Monday, August 24, 2015

When Temporary Permanently Expires

As I was preparing to uproot myself and move away, I realized how much the act of moving brings time and its temporary-ness to the forefront of life. Suddenly, weeks are fleeing and leaving behind only days, and eventually the days hand out numbered minutes until none remain and it becomes “time.”

Perhaps this is life, though- a series of moments that are innately temporary but which we are so keenly deluded by their perceived permanence and longevity.

As much as I know that something is temporary, I always still grant it permission to carve out a permanent space in my mind and my heart. It deeply roots itself in my memory and becomes tangled in the roads and highways of my emotions.

I think back to an event which I always knew would be temporary- graduate school at UIC.
I knew that when I began UIC it was a temporary two years. I was on borrowed time and residing in rented spaces. But nonetheless, it became my home. It carved its nooks and settled inside of me so comfortably that attempting to resist it would have been criminal.

There were people there, and places there, and small, tucked-away spaces there…oh, Dr. Suess and the places you’ll go! I considered these things- these people and places and small, tucked-away spaces- mine; I owned them. The Damen and Schiller bus stop was my stop. Locker 152 at the West Campus Gym was my locker. The seat in the front row, slightly to the left in SPH 132 was my seat. In reality, these were shared spaces; others’ ownership overlapped with mine. Someone else is currently waiting at the Damen and Schiller bus stop, enjoying the view of the park and the smell of Stan’s Donuts. Another is using locker 152, playing a combined game of Tetris and Jenga, manipulating and balancing a pair of gym shoes, a lunch, and a school bag inside of a tiny locker. The left-center seat in SPH 132 knows countless notes, naps, and worried frowns of those who have sat there.  So these places may not be mine, but my memory of them is.

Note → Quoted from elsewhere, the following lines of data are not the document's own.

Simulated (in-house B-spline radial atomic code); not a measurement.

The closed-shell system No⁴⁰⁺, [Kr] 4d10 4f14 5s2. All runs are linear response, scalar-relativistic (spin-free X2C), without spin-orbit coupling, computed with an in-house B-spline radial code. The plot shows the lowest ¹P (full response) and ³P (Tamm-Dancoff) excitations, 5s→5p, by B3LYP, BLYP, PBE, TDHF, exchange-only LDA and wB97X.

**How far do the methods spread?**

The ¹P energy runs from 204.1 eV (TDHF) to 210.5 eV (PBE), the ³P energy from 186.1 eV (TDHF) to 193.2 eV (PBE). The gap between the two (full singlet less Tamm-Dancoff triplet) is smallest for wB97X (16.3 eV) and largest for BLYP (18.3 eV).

Maybe- just maybe- there’s a small, little piece that is mine. Maybe it’s just in my mind, maybe just in my heart, but most likely in both. It was mine for those ten minutes every morning, for the hour and a half every other weekday, and for the 50 minutes every Tuesday and Thursday afternoon. I will probably never return to the stop, refill the locker, or settle into that desk again. Others will leave too, their temporary time permanently expired. Those places, though? They are what remains and so will the ownership in our head and our hearts. And that’s life- our time is temporary, but our ownership of the memories- the people and the places, the sometimes small, tucked away spaces- those are permanent.


And so it became “time” on a rainy July morning. My permanent home slipped between my fingers allowing space and open hands for a new residence- Houston. In that time, Texas has passed out its days to me, a number of nights, and some ticked away minutes. I am aware, just as I was at UIC, that parts here are temporary, but for now I’m making the wise mistake of letting them settle in my bones as if they are everlasting. That is, afterall, the beauty of the temporary- it is we who control its permanence.